Ann Lowe is one of the most iconic American fashion designers. Lowe designed one of the most famous wedding dresses in the 1900’s; the wedding dress of Jacqueline Bouvier for her marriage to John F. Kennedy in 1953. The wedding dress was made from ivory taffeta and inspired brides across the country to mimic her style for the next several years. In addition to the wedding dress, Lowe designed the ten pink bridesmaids dresses.
Ann Lowe, who was born in 1898 in Clayton, Alabama, was the great granddaughter of a slave and plantation owner. Lowe was also daughter and granddaughter to dress makers in Alabama society. Ann Lowe was able to overcome the many obstacles she faced in life including discrimination. Lowe was ambitious and she faced two uphill battles in the fight to reach her dreams; she was a woman and she was African-American. Fortunately, Lowe did not let the cultural climate of the day deter her from living the life she wanted to live. Ann Lowe had learned about dress making from her mother and grandmother. It was her dream to design dresses as well, so in 1917 Lowe enrolled in the S.T. Taylor Design School in New York City.
Fashion school in New York was difficult when it came to social matters for Lowe. The white students ignored her so she worked hard to ignore the social atmosphere and concentrate on her studies. After graduating from fashion school, Ann Lowe moved to Tampa, Florida where she opened a salon. In 1928 she decided to move back to New York to pursue her dream of fashion design. Upon her return to New York, Ann Lowe worked in retail clothing stores on commission and continued to work on her design career while not on the company clock. Lowe began designing for top design houses in New York and her name was kept a secret due to her color. Her hard work paid off in 1946 when a dress she designed was worn by Olivia de Havilland at the Academy Awards. Olivia de Havilland accepted her Academy Award for Best Actress while wearing Lowe’s design for her part in “To Each His Own.” The name on the dress was Sonia Rosenberg.
Ann Lowe continued designing dresses and her name slowly became known. Her designs were preferred by society women in New York such as the Rockefellers and the DuPonts; the most well known being Jackie Kennedy. Ann Lowe was considered New York society’s “best kept secret.” Women did not readily admit they were wearing a dress designed by an African-American; but no-one could deny her natural talent and eye for design.

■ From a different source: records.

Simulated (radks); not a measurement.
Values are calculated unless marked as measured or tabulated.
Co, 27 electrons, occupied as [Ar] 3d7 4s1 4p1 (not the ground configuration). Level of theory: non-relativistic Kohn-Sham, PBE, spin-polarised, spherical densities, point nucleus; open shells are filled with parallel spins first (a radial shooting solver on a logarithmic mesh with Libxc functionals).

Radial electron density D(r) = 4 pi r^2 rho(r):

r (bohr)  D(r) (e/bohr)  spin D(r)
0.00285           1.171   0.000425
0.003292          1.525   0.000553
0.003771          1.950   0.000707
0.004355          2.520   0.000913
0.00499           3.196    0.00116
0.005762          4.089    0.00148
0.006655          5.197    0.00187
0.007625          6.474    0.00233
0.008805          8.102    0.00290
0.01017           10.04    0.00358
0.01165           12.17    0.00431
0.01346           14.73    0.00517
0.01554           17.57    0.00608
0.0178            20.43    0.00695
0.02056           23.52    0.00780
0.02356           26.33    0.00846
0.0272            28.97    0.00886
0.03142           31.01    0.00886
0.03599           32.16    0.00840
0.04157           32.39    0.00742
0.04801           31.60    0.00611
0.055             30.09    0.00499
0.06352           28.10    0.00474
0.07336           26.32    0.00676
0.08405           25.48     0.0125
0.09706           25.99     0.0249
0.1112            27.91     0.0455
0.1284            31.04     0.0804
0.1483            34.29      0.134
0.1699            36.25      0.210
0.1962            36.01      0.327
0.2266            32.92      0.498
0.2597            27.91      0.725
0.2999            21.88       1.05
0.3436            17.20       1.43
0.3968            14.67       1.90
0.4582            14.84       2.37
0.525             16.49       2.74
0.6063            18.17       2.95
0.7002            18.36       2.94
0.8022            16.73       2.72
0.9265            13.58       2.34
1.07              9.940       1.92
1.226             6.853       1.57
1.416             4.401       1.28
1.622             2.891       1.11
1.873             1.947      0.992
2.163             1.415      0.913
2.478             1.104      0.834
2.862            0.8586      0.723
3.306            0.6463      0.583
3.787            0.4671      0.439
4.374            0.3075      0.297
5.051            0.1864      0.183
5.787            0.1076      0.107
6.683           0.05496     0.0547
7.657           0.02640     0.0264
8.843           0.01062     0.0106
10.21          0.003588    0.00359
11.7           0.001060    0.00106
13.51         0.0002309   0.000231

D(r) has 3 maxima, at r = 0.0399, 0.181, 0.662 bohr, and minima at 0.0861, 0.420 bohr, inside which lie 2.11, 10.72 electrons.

Unfortunately Ann Lowe’s health deteriorated over the years and she lost an eye to glaucoma. This did not stop her from designing dresses. She continued to work for Madeline Couture in New York and then tried her hand at her own label, Ann Lowe Originals for a short time on Madison Avenue in New York. In 1968, Ann Lowe won an award for her designs; “Couturier of the Year” and her name was listed in the Social Directory.
Ann Lowe designs can be seen in present day at the Costume institute of the New York Metropolitan Museum of Art, Washington D.C. Black Fashion Museum and the Smithsonian.